Unfortunately, the Mac doesn’t have similar privacy protections. It’s therefore helpful to detect if Bluetooth is enabled so users can be advised to turn it off through a product like 1Password Extended Access Management.

In that same vein, earlier, we also toyed with the idea of enumerating the connected devices ourselves; however, for the same reasons, we should avoid enumerating these connected devices. The use case above around gathering device peripheral inventory is just not valuable enough to warrant the privacy violation. So we are only going to implement the Bluetooth status portion. If someone needs this feature, they should build an osquery extension.

Is it future proofed?

Apple relies on Bluetooth for its wireless products. It’s likely to be a relevant technology for many years. It also seems logical to assume apps will always be able to enumerate the state of the Bluetooth radio at least, so they can present an alternative user experience if Bluetooth is not available.


Based on the above, I think our table deserves to be made (though the maintainers will ultimately decide during the review process). We also decided on a major caveat that we will not enumerate connected devices for privacy reasons.

Now that we feel confident this will add value, it’s time to start thinking carefully about how to design and ultimately develop our table.

Step 2: Designing your table

A lot of osquery tables are good, but some are great. What is the difference between good and great tables? While it’s just my opinion, I think that a good table should try to achieve all of the following:

  • A great name. The table’s name should help facilitate user discovery. The primary way osquery users find tables is by perusing the schema. Unless you plan on making the table multi-platform in the future, care should be taken to pick a name that best represents that concept on the targeted platform (ex: on macOS, “apps” is a better platform-specific term than “programs”).

  • A use-case-driven schema. A table’s columns should be chosen to enable practical use-cases. Even when developing a platform-specific table, one should choose column names that are still valid if the table eventually works across platforms. If a table enumerates data that can be different per user, include a username or UID column for easier joining.

  • Accurate data. Data should be procured from accurate sources and normalized to standard units (ex: timestamps are always UNIX epoch). In non-privileged environments, a good table returns as much data as practically possible.

  • Complete documentation. Great table documentation should include relevant examples and descriptions that help users interpret numerical codes and other data that aren’t obvious at face value. If a user can’t understand the output of the table, then it doesn’t do them much good.

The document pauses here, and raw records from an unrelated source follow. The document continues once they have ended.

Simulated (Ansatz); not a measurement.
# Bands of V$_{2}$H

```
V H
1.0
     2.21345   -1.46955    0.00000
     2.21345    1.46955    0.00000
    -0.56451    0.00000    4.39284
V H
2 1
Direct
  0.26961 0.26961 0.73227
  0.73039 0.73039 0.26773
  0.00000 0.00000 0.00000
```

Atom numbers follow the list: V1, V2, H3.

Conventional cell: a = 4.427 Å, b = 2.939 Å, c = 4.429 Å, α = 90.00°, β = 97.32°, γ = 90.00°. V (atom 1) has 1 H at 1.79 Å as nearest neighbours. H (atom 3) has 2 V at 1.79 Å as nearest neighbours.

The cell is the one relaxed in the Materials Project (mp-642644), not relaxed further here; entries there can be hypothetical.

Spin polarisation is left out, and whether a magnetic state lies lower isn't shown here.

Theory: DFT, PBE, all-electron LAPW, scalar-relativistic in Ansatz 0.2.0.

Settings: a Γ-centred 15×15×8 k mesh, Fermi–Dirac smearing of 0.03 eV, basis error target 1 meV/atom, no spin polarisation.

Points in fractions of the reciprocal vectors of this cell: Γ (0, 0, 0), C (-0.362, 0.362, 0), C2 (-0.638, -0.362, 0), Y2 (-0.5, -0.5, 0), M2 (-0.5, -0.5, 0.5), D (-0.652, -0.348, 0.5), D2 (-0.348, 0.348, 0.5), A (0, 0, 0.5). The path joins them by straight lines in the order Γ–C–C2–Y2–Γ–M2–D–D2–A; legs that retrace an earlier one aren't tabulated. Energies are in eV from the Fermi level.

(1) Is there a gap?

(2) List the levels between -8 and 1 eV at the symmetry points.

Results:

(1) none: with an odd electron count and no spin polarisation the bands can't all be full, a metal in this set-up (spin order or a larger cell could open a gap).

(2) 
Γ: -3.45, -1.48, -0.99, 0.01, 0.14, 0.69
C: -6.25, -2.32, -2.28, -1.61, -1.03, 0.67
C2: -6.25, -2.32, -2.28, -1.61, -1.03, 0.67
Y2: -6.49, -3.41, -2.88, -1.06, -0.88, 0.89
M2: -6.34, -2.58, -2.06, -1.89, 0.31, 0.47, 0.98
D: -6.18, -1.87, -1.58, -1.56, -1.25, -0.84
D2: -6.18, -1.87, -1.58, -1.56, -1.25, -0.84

  • Performant. When queried naively (ex: SELECT * FROM table), the table should return results with the lowest performance overhead possible. If specific columns are computationally expensive, they should be excluded by default unless the user queries explicitly for them.


A quick word about table names that end in “events”

Don’t end your table name with the word events unless you know what you are doing. In osquery, tables like process_events, disk_events and file_events behave differently than standard tables. As their name implies, they produce logs of events that have happened since the last time the table was queried, not the system’s current state. You can read more here.


Step 3: Strategizing development

The paradoxical secret of new table development is that it’s all been done before. What I mean is, while the table itself may be new and innovative, the underlying strategies it uses to collect the data necessary to populate the table are likely not.

For all of the macOS tables I’ve developed, the data is sourced by implementing one of the following simple strategies:

  • Reading a .plist. macOS stores and continuously updates a surprisingly amount of valuable data in plists (dictionaries of properties) littered throughout the operating system. I’ve used this strategy in many of the macOS tables I wrote, including gatekeeper, portions of sharing_preferences, and some of the columns in the apps table.

  • Reading an SQLite database file.β€ŠWhen plists aren’t enough, macOS often uses SQLite database files to store logs and other structured data on the file system. I used this strategy when writing the gatekeeper_approved_apps and tables. If all the data you need is in an SQLite database, you may not need to write a full-fledged table and instead can do what’s known as Automatic Table Configuration (ATC).

  • Using a macOS API. Apple’s APIs are surprisingly well documented, and many command-line utilities leverage these APIs to produce their output. For example, the shared_folders table leverages the public Directory Services API to output all files and folders that a computer has shared on the network. This is the best-case scenario because these public APIs come with some guarantees to developers, ensuring their viability as future versions of macOS are released. This means our table will likely not break when new macOS versions are released. On the opposite end of the spectrum, sometimes Apple’s tools will use private APIs that don’t carry such a contract and should be used only as a last resort (I ran into this for several fields in the sharing_preferences table).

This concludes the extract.